FSLH: Flexible Mechanized Speculative Load Hardening

TL;DR

This paper introduces a flexible speculative load hardening technique that balances security and performance, protecting arbitrary programs against Spectre attacks with formal security guarantees.

Contribution

It generalizes existing SLH methods into a flexible framework with formal security proofs, improving protection for non-cryptographic code.

Findings

Flexible SLH achieves strong security guarantees.

Formal proof confirms security properties of the proposed variants.

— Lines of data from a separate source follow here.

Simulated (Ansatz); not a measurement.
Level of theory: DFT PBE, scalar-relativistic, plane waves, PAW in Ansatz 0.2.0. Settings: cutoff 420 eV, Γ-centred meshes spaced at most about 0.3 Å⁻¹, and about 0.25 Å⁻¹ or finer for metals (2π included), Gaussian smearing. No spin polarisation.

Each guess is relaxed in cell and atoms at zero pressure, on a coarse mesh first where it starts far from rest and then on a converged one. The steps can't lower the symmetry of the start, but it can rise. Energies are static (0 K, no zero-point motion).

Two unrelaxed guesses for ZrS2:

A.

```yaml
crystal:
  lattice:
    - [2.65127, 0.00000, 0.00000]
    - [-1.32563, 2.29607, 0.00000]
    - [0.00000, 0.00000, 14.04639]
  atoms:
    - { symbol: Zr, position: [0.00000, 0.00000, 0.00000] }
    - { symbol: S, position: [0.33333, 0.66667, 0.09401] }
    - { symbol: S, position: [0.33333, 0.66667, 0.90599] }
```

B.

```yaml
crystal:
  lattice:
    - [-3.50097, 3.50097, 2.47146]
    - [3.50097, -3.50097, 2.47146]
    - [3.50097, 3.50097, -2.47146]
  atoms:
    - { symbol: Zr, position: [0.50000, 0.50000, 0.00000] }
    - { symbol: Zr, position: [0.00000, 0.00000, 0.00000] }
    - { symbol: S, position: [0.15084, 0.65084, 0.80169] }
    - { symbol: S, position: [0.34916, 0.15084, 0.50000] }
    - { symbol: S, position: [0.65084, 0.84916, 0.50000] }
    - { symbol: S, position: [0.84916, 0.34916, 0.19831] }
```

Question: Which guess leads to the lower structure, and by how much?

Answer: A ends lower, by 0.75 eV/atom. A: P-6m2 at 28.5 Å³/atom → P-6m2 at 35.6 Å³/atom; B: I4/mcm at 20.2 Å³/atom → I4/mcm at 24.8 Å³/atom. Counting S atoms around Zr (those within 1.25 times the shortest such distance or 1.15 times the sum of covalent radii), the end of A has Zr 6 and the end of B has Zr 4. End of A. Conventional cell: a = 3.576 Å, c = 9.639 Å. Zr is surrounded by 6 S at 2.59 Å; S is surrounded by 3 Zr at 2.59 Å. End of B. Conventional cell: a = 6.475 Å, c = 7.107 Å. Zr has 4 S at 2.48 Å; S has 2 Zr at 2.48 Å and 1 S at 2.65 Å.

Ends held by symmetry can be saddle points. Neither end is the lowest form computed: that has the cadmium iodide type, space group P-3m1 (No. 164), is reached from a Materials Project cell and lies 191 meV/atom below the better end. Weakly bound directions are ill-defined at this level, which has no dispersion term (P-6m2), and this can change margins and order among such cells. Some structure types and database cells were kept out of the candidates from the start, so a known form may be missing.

Encompasses existing SLH methods as special cases.

Abstract

The Spectre speculative side-channel attacks pose formidable threats for security. Research has shown that code following the cryptographic constant-time discipline can be efficiently protected against Spectre v1 using a selective variant of Speculative Load Hardening (SLH). SLH was, however, not strong enough for protecting non-cryptographic code, leading to the introduction of Ultimate SLH, which provides protection for arbitrary programs, but has too large overhead for general use, since it conservatively assumes that all data is secret. In this paper we introduce a flexible SLH notion that achieves the best of both worlds by generalizing both Selective and Ultimate SLH. We give a suitable security definition for such transformations protecting arbitrary programs: any transformed program running with speculation should not leak more than what the source program leaks sequentially. We formally prove using the Rocq prover that two flexible SLH variants enforce this relative security guarantee. As easy corollaries we also obtain that, in our setting, Ultimate SLH enforces our relative security notion, and two selective SLH variants enforce speculative constant-time security.